We won’t know until tonight whether Crowley has decided to defy the rules and assert herself as the moderator, and it will be interesting to see how the candidates respond if she does. But in the meantime, we thought this was a good opportunity to explore other ways that moderators could spice up the now stale format of presidential debates.
Here, we’ve come up with some suggestions of ways to keep the candidates on their toes and help us all have a lot more fun.
Ostensibly, presidential campaigns are extended job interviews, and the debates are really just the last round. So it makes sense to take a page out of the private sector, and ask candidates some of the mind-benders that job applicants face at the nation's top companies.
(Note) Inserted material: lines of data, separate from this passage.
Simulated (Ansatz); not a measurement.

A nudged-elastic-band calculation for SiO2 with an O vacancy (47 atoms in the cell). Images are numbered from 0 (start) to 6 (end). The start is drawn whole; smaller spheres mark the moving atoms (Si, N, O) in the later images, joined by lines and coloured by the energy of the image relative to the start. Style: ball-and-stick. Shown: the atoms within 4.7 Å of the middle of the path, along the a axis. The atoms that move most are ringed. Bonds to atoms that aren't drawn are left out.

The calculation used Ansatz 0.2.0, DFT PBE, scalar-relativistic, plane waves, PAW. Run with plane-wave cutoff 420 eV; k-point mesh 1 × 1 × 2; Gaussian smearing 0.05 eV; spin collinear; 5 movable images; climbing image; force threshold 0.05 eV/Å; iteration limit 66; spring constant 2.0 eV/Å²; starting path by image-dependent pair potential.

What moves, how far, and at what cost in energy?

Here are some examples, pulled straight from the Wall Street playbooks:
- What line on your resume is the most fake?
- What's the outlook for U.S. cucumber prices for this year?
- If you were shrunk to the size of a pencil and put in a blender, how would you get out?
- Disaster is about to strike the city of San Francisco. How long would it take you to evacuate the entire city?
- Are you trying to screw us over?
We would also include a lightning round with questions like:
- If you were a fruit, what kind of tree would you be?
- If you could have any superpower, what would it be?
- What is the worst book you ever read?
- What is the average price of a gallon of milk in the U.S. today?
The biggest problem with the current debate format is that the style of questioning makes it easy for candidates to give canned responses, and skip over questions they don't like.
An easy way to fix that is to change the questions. Rather than broaching general topics like how to 'save Social Security' or 'stop the Iranian threat,' moderators should force the candidates to say how they would respond to specific situations that could arise during their time in office.
'Ratings agencies are warning that they are going to downgrade the U.S. if Congress doesn't pass a budget within the next two months. What are the specific steps you take in the first week to work out a deal with Congressional leadership?'
'A bomb just went off at the intersection of the I-405 and I-10 freeways in Los Angeles. Intelligence indicates that Islamist terrorists were involved, but the group's nationality and affiliations are not yet known. What are the first three things you do?'
And here's a particularly provocative one, posed during a recent focus group of female swing voters in suburban Virginia: 'Your wife has been raped. Do you allow her to have an abortion?'
A big criticism of the current debate format is that the Commission selects moderators with a liberal bias -- for example, PBS News host Jim Lehrer, who moderated the first debate. A good way to solve that would be to have two moderators, one selected by each candidate.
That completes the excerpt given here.